Banele Gumede had been staying with his aunt in Zamani, near the Isipingo water treatment works, when he disappeared on Wednesday morning. He was last seen playing outside the house.

His father, Sandile Khwela, said they had searched until midnight on Wednesday and continued searching from dawn on Thursday.

A man living below Banele’s aunts home noticed a sandal between the shacks and notified the father who had been searching the nearby swamps.

Between the homes are wooden poles with overhead electrical cables. A resident had illegally connected a wire to the overhead cables and run the wire down between the shacks.

Banele was found at 8am on Thursday face down between the houses.
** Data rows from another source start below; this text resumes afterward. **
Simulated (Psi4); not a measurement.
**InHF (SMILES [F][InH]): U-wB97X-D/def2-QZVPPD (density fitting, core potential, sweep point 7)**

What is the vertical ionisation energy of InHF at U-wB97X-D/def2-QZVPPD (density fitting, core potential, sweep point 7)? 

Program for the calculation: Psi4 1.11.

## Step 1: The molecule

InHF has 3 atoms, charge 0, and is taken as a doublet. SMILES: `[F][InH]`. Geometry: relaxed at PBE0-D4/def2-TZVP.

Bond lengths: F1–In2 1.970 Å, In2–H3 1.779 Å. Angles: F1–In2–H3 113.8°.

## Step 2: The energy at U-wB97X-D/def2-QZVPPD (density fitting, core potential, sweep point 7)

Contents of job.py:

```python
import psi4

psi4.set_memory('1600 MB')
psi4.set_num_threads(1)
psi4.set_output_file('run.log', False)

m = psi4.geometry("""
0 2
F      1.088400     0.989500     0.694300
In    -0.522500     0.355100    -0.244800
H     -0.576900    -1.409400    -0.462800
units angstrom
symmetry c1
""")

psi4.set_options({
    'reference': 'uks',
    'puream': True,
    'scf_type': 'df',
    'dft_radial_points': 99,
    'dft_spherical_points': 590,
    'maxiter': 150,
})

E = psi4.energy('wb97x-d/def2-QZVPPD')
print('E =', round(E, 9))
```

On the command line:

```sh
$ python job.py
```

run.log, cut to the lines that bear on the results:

Zethu Gumede, the boy’s aunt, said it appeared Banele went to fetch his soccer ball when he stepped on the live wire. He did not reach the soccer ball which was a metre away from where he died. The wire was still live and stuck between his toes. His foot was burnt.

“When I came closer to the sandal I saw my son lying face down. I picked him up thinking he was alive. I felt the electrical surge and dropped him. Smoke was coming out from places where the wire touched water. One of the residents disconnected the wire and we removed him,” Khwela said.

The father said they had not had money for creche fees for the week so he had left his son with the boy’s aunt.

Khwela who lives in Malukazi across the road from Zamani, works part time in Reunion. The boy’s parents at first thought Banele had walked home and had been frantically searching the route between the two areas.

Disgruntled residents, who knew the person that had connected the wire, were angry because he had not buried the wires underground.

Police spokesman, Major Thulani Zwane, said an inquest docket had been opened at uMlazi police station.

eThekwini Municipality spokeswoman, Tozi Mthethwa, said Zamani was one of the areas noted by the city as an illegal electricity connection hot spot. She said there had been numerous weekly operations, to remove illegal connections, only to be reconnected by residents.

“We continuously warn residents against cable and electricity theft as it often results in devastating and tragic consequences, such as loss of life. There is also damage to infrastructure costing the municipality about R230 million annually,” Mthethwa said.

eThekwini mayor James Nxumalo expressed his deepest condolences to the family of the child.

“The life of an innocent child has been lost because of this criminal act. This must be viewed as a lesson that illegal electricity connections are bad for the economy and a hazard to the lives of the people who reside in these communities.”

Other incidents were people have been electrocuted because of illegal connections and exposed cables:

* January - Princess Ntuli, 37, was electrocuted in Intshawini, near Stanger. Ntuli was walking barefoot with a bucket of water on her head when she came into contact with low hanging live wires.

* January - Nontobeko Mjoli, 5, of the Jika Joe informal settlement in Pietermaritzburg stepped on an exposed live wire and was killed. In 2013 Aviwe Vava, 6, died while visiting her parents in the same area when she slipped and grabbed a live wire in an attempt to break her fall.

* February - Barefooted Mhlengi Bright Hlophe, 5, and Bafana Mtshali, 17, died at the Chiltern Drive informal settlement in Shallcross when they stepped on live wires in two separate incidents.

* April - A prized pregnant Arabian horse that had been grazing on a Hazelmere farm, north of Durban, was electrocuted by an exposed cable. The cable had been dug up by thieves.